HBO Has Spoken on the Fate of Watchmen and That Game of Thrones Prequel

Compared to 2019, which saw the final season of Game of Thrones and the incredible success of Watchmen, 2020’s looking comparatively thin for HBO—although there’s still a lot of intriguing new and returning premieres on the horizon. Regardless, there are lots of questions about whether Watchmen will return for a second season—and plenty of people want to know when the first, long-gestating Game of Thrones spinoff will premiere (and they also want to know what happened to the original pilot that HBO declined to pick up).

HBO’s president of programing, Casey Bloys, has answers—for the Game of Thrones questions, at least. Watchmen’s future is still up in the air, but uh...it probably isn't gonna happen, and certainly not anytime soon.

Speaking with The Hollywood Reporter at the Television Critics Association upfronts on Wednesday, Bloys explained that Watchmen’s future was up to showrunner Damon Lindelof.

Lindelof, who also created Lost and The Leftovers, created a fairly successful nine-episode “sequel” series to Alan Moore’s seminal graphic novel. The show was controversial, especially since Moore vehemently didn’t want a sequel, and even most fans were skeptical it could be done. Lindelof’s series, which starred Regina King, Jeremy Irons, and Yahya Abdul-Mateen II, was a shocking masterpiece. But the story those nine episodes told is essentially finished, and Lindelof has indicated that he doesn’t know if he has another Watchmen story in him. Bloys told THR that was...fine.

"The one thing Damon has been clear about is he doesn't see a continuation of this story," Bloys said. "He has to think about it more, and we have to think about, as it relates to Emmys, what the right category is so that we're not misrepresenting where we want it to be or where it should be. A lot of that will depend on Damon's plans for the future and what he's thinking about."

In other interviews, Lindelof has said that even if he’s done with Watchmen, he’s intrigued by what ideas other creators might have for the deconstructivist superhero world Moore originally created, but Bloys seemed to suggest Lindelof’s presence would be a key part of any future Watchmen seasons.

“I think Damon did a brilliant job. It is so much from his brain—obviously, I know there was the underlying IP—but the reinvention and the world is so much from his brain that it's hard to imagine somebody else doing it," Bloys said. "Not to say it can't be done, but right now I'm just giving Damon the time he needs to think about what he wants to do, creatively, next."

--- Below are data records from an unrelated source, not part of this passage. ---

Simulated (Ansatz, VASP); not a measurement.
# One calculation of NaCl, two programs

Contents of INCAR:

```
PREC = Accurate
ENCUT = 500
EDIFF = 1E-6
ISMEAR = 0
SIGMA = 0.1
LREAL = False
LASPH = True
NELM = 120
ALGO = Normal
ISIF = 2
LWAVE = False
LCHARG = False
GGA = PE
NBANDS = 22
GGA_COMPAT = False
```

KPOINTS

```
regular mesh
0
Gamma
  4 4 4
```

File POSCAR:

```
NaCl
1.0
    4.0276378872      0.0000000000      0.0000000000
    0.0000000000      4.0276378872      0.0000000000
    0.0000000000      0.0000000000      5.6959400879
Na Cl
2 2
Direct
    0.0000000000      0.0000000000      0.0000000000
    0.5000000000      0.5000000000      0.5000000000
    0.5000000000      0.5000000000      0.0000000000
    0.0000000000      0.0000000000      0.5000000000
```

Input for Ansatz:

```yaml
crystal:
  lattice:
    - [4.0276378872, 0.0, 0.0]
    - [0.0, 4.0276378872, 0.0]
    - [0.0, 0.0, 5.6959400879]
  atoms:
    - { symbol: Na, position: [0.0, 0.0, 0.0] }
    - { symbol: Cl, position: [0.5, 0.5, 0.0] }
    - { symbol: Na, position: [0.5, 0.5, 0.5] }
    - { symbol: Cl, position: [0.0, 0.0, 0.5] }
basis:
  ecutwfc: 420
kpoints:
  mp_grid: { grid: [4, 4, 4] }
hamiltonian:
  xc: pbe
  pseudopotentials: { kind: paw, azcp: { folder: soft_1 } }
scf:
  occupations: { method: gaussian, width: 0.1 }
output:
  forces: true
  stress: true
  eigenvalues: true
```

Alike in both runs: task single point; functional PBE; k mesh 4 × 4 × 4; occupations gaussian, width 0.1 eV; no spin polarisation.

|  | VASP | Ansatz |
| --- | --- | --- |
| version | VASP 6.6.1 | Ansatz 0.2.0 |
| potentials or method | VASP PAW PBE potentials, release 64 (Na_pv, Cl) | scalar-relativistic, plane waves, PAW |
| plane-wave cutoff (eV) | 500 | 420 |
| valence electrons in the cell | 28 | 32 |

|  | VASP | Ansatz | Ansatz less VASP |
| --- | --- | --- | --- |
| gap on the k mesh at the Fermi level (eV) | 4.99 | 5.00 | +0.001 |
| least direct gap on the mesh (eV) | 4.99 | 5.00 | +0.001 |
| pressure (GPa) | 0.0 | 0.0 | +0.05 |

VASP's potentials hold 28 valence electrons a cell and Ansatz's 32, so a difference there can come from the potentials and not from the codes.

So, at this juncture, it does not appear there will be a second season of Watchmen, which is kind of a remarkable bit of restraint, given how successful its first season was. There will, however, be more Game of Thrones coming, as HBO revealed that the spinoff House of the Dragon, which focuses on the Targaryen Kings prior to Robert’s Rebellion and the events of GoT, is expected to air in 2022.

House of the Dragon is based on the history-text-esque books that George R.R. Martin is writing while everyone waits for him to finish The Winds of Winter, and it came as a bit of a shocker when HBO announced they’d ordered it to series. For a long time, it seemed as though the network was interested in a prequel series about the events of the Long Night, and potential showrunner Jane Goldman had shot a full pilot starring Naomi Watts. HBO passed on the pilot, though, and ordered House of the Dragon to go straight to series literally hours later.

Bloys explained that the main reason HBO went with House of the Dragon over Goldman’s pilot was because the latter was based on Martin’s books and was more recent Westerosi history than the events of the Long Night. In other words, there was “a bit more of a roadmap.”

"One of the things that I think Jane did beautifully—and it was a big challenge that she took on—which was there was a lot of world invention because she set her pilot 8,000 years before the current show," Bloys said. "It required a lot of thinking about what would it look like back then—how would people talk and relate to each other and what was the mythology underneath? It was a really big swing."

“I would not point to one thing and say, 'This or that totally missed'; sometimes pilots gel and sometimes they don't and that's just the process,” he continued. “So when we looked at House of the Dragon, one of the advantages it had was it had text from George R.R. Martin and had the Targaryen history. There was a bit more of a roadmap. It was an easier decision to say, 'Alright, let's go straight to series.' It wasn't like there was anything glaringly wrong about the pilot, it's just sometimes these things click and sometimes they don't."

House of the Dragon will premiere sometime in 2022. Watchmen Season Two probably won’t ever happen. Still TBD on The Winds of Winter, for what it’s worth.